Mumbaikars are no stranger to the Fiat Padmini. It’s beautiful chrome lined headlights, tight figure that nimbles it’s way through traffic, and iconic front grill are part of the city’s landscape. While Ambassadors were once the kings of Indian roads, the Padmini was the veritable Queen of Bombay.
However, foreigners and people unfamiliar with Bombay’s love affair with the Padmini are often taken aback by how many black and yellow taxis frantically swarm around our city, their 1100cc engines humming like bumble bees. For example, Wes Anderson’s opening scene of The Darjeeling Limited is complete slack-jawed dedication to the little vehicle that nimbly threads through congested Indian roads. As a director with a keen eye for the beleaguered beauty of a bygone era he had to feature the Queen of Indian cars.
Markku Lahdeshmaki (switch up the consonants a bit and it could be a South Indian name), a Finnish photographer from Los Angeles, experienced a similar feeling when he was on assignment in India.
“When I first came into the city from the airport all the little taxis really caught my attention. One evening I was sipping beer in the hotel bar. I scribbled ideas on a napkin. I couldn’t shake the vision of all those taxis. So I sketched one of them with a man standing next to it. Immediately, I knew I wanted to do this project. The idea was different,” he commented to Scroll.

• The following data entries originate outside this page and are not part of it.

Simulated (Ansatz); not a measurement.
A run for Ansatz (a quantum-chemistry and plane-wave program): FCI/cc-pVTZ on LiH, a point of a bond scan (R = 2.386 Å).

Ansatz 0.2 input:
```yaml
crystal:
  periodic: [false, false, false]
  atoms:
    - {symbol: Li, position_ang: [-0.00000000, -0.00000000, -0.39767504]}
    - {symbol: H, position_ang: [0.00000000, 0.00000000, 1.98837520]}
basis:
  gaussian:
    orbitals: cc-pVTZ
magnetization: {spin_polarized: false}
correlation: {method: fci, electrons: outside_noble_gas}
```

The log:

Nowadays it’s actually quite rare to find an abundance of non-production cars that still remain inseparable from the cities they helped define. There’s the Ford Falcon and Buenos Aires, the Studebaker Coupe-Express speckled about small towns in Texas, as well as the Padmini and Bombay.
That’s why this talented photographer who’s been clicking photos since he was a 4-year-old could not resist capturing the integral relationship the Padmini cab and Bombay share. In just a matter of three days Markku managed to capture a stunning project by the name of Mumbai Taxi Company.